During a phone conversation on June 24, Iranian Foreign Minister Amir Abdollahian and his Russian counterpart Sergei Lavrov discussed bilateral relations and the unfolding developments in Russia with the Wagner Group move toward Moscow Rostov. Abdollahian "Voiced support for the rule of law in all countries, including Russia - a neighbor and a friend... and said he was confident that Russia would get through this stage." Abdollahian emphasized the importance of rejecting any external interference in countries' internal affairs, adding that the events in Russia were of an "absolutely domestic nature."
The spokesperson of the Iranian Foreign Ministry had employed similar language to describe Tehran's response to a military rebellion led by Yevgeny Prigozhin, the head of the mercenary Wagner Group.
Tehran maintains a keen interest in monitoring the events unfolding in Russia, and its media consistently demonstrates unwavering support for President Putin and his capacity to manage the situation effectively. The relationship between Iran and Russia has seen notable improvement, particularly in the aftermath of Russia's intervention in Ukraine. Iran supplies kamikaze drones -Shahed-136 one-way attack (OWA) unmanned aerial vehicles (UAVs) - to Russia, which are utilized by the Russian military in targeting military and civilians. Furthermore, reports emerged in March suggesting Russia considered selling advanced Su-35 fighter jets to Iran.
Conservative media have accused the West of orchestrating the rebellion. IRGCs affiliated Tasnin News Agency argued that NATO had orchestrated the rebellion to make up for "Ukraine's failed counter-offensive."
Nour News, affiliated with the Supreme National Security Council (SNSC), maintained that although Wagner's group rebellion "may be "psychologically effects" It "lacks the necessary strength to challenge the Russian army." Nour also stated that Russia is a victim of a western "hybrid warfare."

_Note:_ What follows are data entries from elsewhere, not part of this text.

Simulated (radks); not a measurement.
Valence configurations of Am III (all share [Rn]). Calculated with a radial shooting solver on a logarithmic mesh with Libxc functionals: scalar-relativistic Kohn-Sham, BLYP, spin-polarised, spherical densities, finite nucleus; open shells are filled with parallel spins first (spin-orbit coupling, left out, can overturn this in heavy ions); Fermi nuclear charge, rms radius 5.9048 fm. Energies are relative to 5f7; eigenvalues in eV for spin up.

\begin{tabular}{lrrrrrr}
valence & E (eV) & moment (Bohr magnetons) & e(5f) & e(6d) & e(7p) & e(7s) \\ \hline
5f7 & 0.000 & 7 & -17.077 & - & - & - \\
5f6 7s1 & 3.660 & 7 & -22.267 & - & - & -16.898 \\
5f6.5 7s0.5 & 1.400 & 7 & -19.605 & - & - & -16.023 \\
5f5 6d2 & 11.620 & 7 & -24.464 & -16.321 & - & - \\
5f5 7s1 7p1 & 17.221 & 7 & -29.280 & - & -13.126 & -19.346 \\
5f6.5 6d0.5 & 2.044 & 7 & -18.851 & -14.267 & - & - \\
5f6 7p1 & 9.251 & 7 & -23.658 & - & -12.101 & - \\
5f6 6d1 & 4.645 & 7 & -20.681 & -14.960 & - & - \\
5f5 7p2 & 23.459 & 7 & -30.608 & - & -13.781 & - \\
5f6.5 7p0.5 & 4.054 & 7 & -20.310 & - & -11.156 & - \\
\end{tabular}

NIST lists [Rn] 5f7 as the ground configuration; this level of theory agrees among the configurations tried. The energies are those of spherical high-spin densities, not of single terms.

Nour News also claimed that the ongoing conflict in Russia had triggered a significant response from the Western media, highlighting their strategic intent to exploit the situation. This deliberate approach indicates a coordinated psychological warfare campaign against Russia to portray the country in dire straits. Furthermore, comments from opponents, such as Mikhail Khodorkovsky, a well-known critic of Putin, who supports the Wagner group, have reinforced the notion of foreign interference and the ulterior motives behind recent developments.
Nour wrote that Khodorkovsky's statement, "In case of an attack on the Kremlin, even supporting the devil is legitimate," is strikingly similar to the views of certain Iranian opposition figures in Western countries. They will endorse chaos and foreign attacks on Iran to further their agendas. The fourth-wave strategy (use of interactive and personalized content to engage audiences) and combined wars centered on cognitive warfare and psychological operations have become integral components of the West's strategic policies against adversaries. These tactics aim to inflict maximum impact on the targeted countries' fourth wave alongside expanding proxy wars.
Nout went on to say that the Western scenario has been evident since the beginning of the Ukraine war, with the United States relying on Ukrainian Westerners like Zelensky and NATO members as proxies. Nour concluded that although cognitive warfare techniques have been extensively employed in this battle, it is unlikely that Russia's power structure will collapse due to such scenarios. Nevertheless, they undoubtedly pose challenges, particularly amidst the ongoing conflict in Ukraine, adding that Kremlin is unlikely to overlook the implications and consequences of these provocations.
Nematullah Ezadi, Iran's former ambassador to Russia, said that the showdown with the Wagner group was predictable and that the inherited internal problems in Russia pose significant challenges for Putin. Ezadi analyzed the dynamics within Russia, particularly regarding the Russian army and intelligence agencies. He observed that these entities had not undergone significant changes since the Soviet era, still relying on older personnel. On the other hand, militia groups like Wagner, which seek temporary benefits from exceptional situations, like what they did in Syria, operate differently from established armies. Consequently, conflicts arise between these groups, and even though the Russian army is not keen on engaging in civil wars, they sometimes find themselves compelled to participate.
The recent escalation involving Wagner and Putin, as well as the broader conflict in Ukraine, has exposed divergent viewpoints within Iran regarding the desired nature of their relationship. Ezadi opined that Iran's involvement in the war in Ukraine was "unnecessary and has been a source of trouble for the country." The war has not created favorable conditions for Iran and has only made things more difficult. The sanctions imposed on Russia have also affected Iran. If the war in Ukraine escalates, Iran will not be able to help Russia much with its internal problems. However, if the war ends, it could create a favorable situation for Iran. Perhaps if the internal differences in Russia reach a point where they are forced to adjust their policies, a better situation will emerge for Iran.
Iran and Russia, facing sanctions imposed by the United States, actively engage in various economic endeavors to circumvent these sanctions. One such approach involves seeking alternatives to using the US dollar in their financial transactions, which helps them mitigate the impact of the sanctions.